On Mon, 2016-05-02 at 13:26 -0600, Simon Glass wrote:
Hi Scott,
On 2 May 2016 at 13:03, Scott Wood oss@buserror.net wrote:
On Mon, 2016-05-02 at 12:57 -0600, Simon Glass wrote:
Hi Scott,
On 1 May 2016 at 17:34, Scott Wood oss@buserror.net wrote:
On Sun, 2016-05-01 at 12:55 -0600, Simon Glass wrote:
Hi,
On 30 April 2016 at 20:18, Vagrant Cascadian vagrant@debian.org wrote:
Please can you add a commit message?
I don't understand these "empty/missing commit message" remarks when there's a one-line changelog (in the subject). Do you seriously want the same line repeated twice in the git commit, just so something shows up in the body of the e-mail? It's one thing if the commit warrants more than a single line (though it's still not accurate to say that the changelog is completely absent), but a spelling fix is about as trivial as it gets... -Scott
It only takes a few seconds to add a commit message and I think it is good practice.
But if you want to allow commits with no message (other than merge/release tag), then we should document it here: http://www.denx.de/wiki/U-Boot/Patches
There is a commit message. It is 'Fix spelling of "occurred"'.
And that wiki link explicitly says, "Put a detailed description after the summary and blank line. If the summary line is sufficient to describe the change, you can omit the blank line and detailed description."
OK I made a little update to make it more limited:
"Put a detailed description after the summary and blank line. If the summary line is sufficient to describe the change (e.g. it is a trivial spelling correction or whitespace update), you can omit the blank line and detailed description."
Does that seem reasonable?
It's an example so it doesn't really limit anything -- if it did, I think that'd be way too specific. The criteria should be whether the single line adequately describes the patch (including justification, etc. if non-obvious). If it doesn't, then ask for a more detailed changelog, the same as you would if it contained more than one line but still didn't adequately describe the patch.
We should avoid submitting new drivers and forgetting a commit message.
I could see a new driver sometimes reasonably having a one-line commit message (which is not the same as "forgetting a commit message"). It's a driver for hardware <foo>. If there's nothing unusual to be noted about the driver, known limitations, etc. then what else is there to say?
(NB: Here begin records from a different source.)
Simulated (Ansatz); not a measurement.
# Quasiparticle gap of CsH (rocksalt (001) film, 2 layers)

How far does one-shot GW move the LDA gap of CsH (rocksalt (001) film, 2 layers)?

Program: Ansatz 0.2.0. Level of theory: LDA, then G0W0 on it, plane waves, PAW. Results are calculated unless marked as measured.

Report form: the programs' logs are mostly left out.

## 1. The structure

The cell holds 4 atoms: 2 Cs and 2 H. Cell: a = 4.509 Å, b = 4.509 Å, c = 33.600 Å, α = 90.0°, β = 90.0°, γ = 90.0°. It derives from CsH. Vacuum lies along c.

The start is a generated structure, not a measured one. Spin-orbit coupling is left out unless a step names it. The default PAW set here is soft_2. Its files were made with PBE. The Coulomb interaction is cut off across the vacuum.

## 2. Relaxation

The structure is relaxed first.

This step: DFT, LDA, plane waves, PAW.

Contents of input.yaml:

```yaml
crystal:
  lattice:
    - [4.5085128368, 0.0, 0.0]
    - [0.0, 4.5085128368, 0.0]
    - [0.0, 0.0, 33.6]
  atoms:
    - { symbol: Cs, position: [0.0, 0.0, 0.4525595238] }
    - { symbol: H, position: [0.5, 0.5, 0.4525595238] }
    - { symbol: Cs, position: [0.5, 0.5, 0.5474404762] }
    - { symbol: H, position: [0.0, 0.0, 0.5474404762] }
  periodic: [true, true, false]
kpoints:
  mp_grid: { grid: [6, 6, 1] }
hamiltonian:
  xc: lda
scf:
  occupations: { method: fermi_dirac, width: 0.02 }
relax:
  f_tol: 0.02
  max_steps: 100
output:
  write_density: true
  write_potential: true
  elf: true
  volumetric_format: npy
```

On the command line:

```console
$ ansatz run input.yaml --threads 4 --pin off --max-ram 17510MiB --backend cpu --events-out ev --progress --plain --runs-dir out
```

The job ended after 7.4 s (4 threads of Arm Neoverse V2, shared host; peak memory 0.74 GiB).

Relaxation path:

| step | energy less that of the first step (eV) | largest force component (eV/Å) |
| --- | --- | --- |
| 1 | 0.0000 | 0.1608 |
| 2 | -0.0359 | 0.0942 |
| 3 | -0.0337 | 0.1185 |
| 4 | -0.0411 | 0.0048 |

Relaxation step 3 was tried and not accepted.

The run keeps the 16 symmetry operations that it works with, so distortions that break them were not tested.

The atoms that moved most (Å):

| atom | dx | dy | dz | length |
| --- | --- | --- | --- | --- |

Also some fixes are trivial (e.g. adding 1 to a result) but the reason for them needs to be explained.
Yes, but simply mandating text beyond the summary line is likely to get you stuff like:
foo: Add 1 to result of blah()
Add one to the result of blah().
Signed-off-by: whoever
The problem there is not brevity, it's that important information is missing.
Sorry if I'm being picky on this. I've spent a *lot* of time over the past few years digging into code and finding changes that are not self-explanatory. That's why I am keen on people adding comments to header files for API functions and struct members
Yes, we could definitely use more API/struct documentation. I have no problem with pushing for better changelogs in cases where more information would be helpful. But we shouldn't mandate the changelog equivalent of:
i++; /* add one to i */
I think it helps for people to answer the question 'why should this code be submitted?' when writing a commit message. For the record. in this case, I would have added a message something like 'Occurred is spelled incorrectly in a number of places. Fix these up to provide consistency'.
OK, but "fix spelling" followed by a diff showing the misspellings conveys the same information quite clearly.